Question

The documentation says:

enum#each_with_object :-

Iterates the given block for each element with an arbitrary object, obj, and returns obj

enum#with_object:-

Iterates the given block for each element with an arbitrary object, obj, and returns obj

But when I tried the below on the both constructs, one gave me the output as expected but the others didn't. So I suspect there is a difference between those two constructs.

Using each_with_object

%w(foo bar).each_with_object({}) { |str, hsh| hsh[str] = str.upcase }
=> {"foo"=>"FOO", "bar"=>"BAR"}

success here!

Using with_object

%w(foo bar).with_object({}) { |str, hsh| hsh[str] = str.upcase }
 => NoMethodError: undefined method `with_object' for ["foo", "bar"]:Array
    from (irb):1
    from C:/Ruby193/bin/irb:12:in `<main>'

failed here!

So what is the difference between these two methods?

Was it helpful?

Solution

each returns an Enumerator object.

%w(foo bar).each.class
=> Enumerator

So, for the first case, the array'll be converted to Enumerator first, then works on the with_object.

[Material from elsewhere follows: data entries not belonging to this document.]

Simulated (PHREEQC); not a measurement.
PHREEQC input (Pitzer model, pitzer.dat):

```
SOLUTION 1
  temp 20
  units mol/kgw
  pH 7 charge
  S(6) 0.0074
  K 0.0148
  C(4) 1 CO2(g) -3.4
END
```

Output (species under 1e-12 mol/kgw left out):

If you want the second case works, you have to convert the array to Enumerator. You can use .to_enum, .each, or .map to convert the array.

%w(foo bar).map.with_object({}) { |str, hsh| hsh[str] = str.upcase }
=> {"foo"=>"FOO", "bar"=>"BAR"}

More details: Enumerator

OTHER TIPS

with object only works on enumerators, which means that you have to chain it on to something that returns one. eg.

%w(foo bar).each.with_object({}) { |str, h| h[str] = str.upcase }

%w(foo bar).detect.with_object(obj) { ... }

So, you can call with_object on anything that returns an enumerator if you don't give it a block (such as map, reduce, detect, find_all...). This includes anything that mixes in Enumerable.

each_with_object is essentially an alias for each.with_object.